Link aggregation

From Wikipedia, the free encyclopedia
Jump to: navigation, search
Link Aggregation between a switch and a server

In computer networking, the term link aggregation applies to various methods of combining (aggregating) multiple network connections in parallel in order to increase throughput beyond what a single connection could sustain, and to provide redundancy in case one of the links should fail.

Further umbrella terms used to describe the method include port trunking,[1]link bundling,[2] Ethernet/network/NIC bonding,[1] or NIC teaming. These umbrella terms encompass not only vendor-independent standards such as Link Aggregation Control Protocol (LACP) for Ethernet defined in IEEE 802.1AX and IEEE 802.1aq or the previous IEEE 802.3ad, but also various proprietary solutions.

Network architects can implement aggregation at any of the lowest three layers of the OSI model.

Regardless of the layer on which aggregation occurs, it balances the network load across all links. Most methods provide failover as well.

Combining can either occur such that multiple interfaces share one logical address (i.e. IP) or one physical address (i.e. MAC address), or it allow each interface to have its own address. The former requires that both ends of a link use the same aggregation method, but has performance advantages over the latter.

Description[edit]

Link aggregation addresses two problems with Ethernet connections: bandwidth limitations and lack of resilience.
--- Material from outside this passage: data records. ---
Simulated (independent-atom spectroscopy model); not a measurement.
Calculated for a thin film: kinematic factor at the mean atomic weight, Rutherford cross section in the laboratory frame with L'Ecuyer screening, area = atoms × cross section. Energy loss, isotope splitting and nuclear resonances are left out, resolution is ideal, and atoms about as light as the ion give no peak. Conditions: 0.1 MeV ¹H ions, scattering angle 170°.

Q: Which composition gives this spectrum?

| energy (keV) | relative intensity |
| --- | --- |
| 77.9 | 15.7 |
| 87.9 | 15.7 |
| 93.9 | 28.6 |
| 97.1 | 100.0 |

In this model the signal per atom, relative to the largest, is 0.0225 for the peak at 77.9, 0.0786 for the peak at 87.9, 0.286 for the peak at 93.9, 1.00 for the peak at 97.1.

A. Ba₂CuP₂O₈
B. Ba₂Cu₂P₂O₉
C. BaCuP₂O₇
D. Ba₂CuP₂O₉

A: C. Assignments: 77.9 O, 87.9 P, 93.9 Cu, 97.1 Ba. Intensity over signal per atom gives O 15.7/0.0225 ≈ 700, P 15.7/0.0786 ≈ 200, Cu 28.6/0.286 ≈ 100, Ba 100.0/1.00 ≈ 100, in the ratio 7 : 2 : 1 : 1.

With regard to the first issue: bandwidth requirements do not scale linearly. Ethernet bandwidths historically have increased by an order of magnitude each generation: 10 Megabit/s, 100 Mbit/s, 1000 Mbit/s, 10,000 Mbit/s. If one started to bump into bandwidth ceilings, then the only option was to move to the next generation which could be cost prohibitive. An alternative solution, introduced by many of the network manufacturers in the early 1990s, is to combine two physical Ethernet links into one logical link via channel bonding. Most of these solutions required manual configuration and identical equipment on both sides of the aggregation.[3]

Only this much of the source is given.